His tenure in the Negro Leagues entitles Prince Joe to a spot in the hallowed annals of professional baseball. But it doesn't begin to do justice to the man.
I had never heard of Joe Henry back in the fall of 2004, when he called to tip me to a fraud being perpetrated by Major League Baseball in the guise of giving Negro Leaguers the pension they so rightly deserve.
It was a fitting introduction. About five minutes into the phone conversation, I'd concluded that if true, the plight Joe was describing would make for an interesting story, and I'd scribbled enough notes to pass along to a staff writer the gist of the thing.
An hour later, Joe was still talking. About his time in the Negro Leagues; about the players he'd known, about the history of Brooklyn, his hometown; about growing up in segregated St. Louis; about politics and religion and race.... I'd long since put down my pen. When I passed along Joe's info to Mike Seely, I told him the story was probably a good one -- and that he should be prepared for the long version. As in the l-o-n-g version.
It would take three years for Joe Henry to win his battle with MLB for a pension settlement. (Chad Garrison provided RFT readers with the details here. You can read Chad's item on Joe's passing here.) In the meantime, though, Joe kept in touch with the paper -- and with its readers. In July 2005 we began publishing a column by Prince Joe. Masquerading as an advice column, the weekly installments served as an excuse for Joe to ramble and to reminisce.
But just as Joe's baseball career doesn't begin to define him as a human being, "ramble and reminisce" is inadequate to the task of characterizing his writings. More often than not, the question that opened "Ask a Negro Leaguer" (which Joe dictated aloud to his grandson, Sean Muhammad, who would forward it to the paper via e-mail) each week was simply a platform Joe would clamber onto to share his views -- on American history, on racisim, on Christianity. Joe was an avid reader of the Bible, and an outspoken critic of organized religion, which he derided as a sham. He admired the Founding Fathers, and treasured the U.S. Constitution nearly as much as he revered the Bible.

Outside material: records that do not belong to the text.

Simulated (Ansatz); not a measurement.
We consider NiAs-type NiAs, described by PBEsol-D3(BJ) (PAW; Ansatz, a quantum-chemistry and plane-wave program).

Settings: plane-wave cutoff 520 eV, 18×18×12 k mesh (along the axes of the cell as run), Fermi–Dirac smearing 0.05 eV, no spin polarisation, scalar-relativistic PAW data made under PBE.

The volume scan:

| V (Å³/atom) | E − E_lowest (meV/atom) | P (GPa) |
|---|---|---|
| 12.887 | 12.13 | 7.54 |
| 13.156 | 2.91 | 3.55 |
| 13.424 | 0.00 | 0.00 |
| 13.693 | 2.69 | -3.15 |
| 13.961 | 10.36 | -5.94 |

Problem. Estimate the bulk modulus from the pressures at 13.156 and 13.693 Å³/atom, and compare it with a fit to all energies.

Declining health -- for years he'd been afflicted with diabetes and painful arthritis -- forced a hiatus for Joe's column a little over a year ago. (Last year Sean collected Joe's columns and published them in book form.)
We kept in touch only sporadically -- I'm kicking myself now.
Joe left me a voicemail message in early November, which led (of course) to a long phone conversation. His health wasn't good, Joe told me, but his wife Lu was looking after him and his cat was keeping him company.
I told him he sounded great. And he did. Barack Obama's victory had buoyed him considerably -- though to be honest I find it impossible to imagine Joe being anything less than "buoyed".
And that's how I'm going to remember him.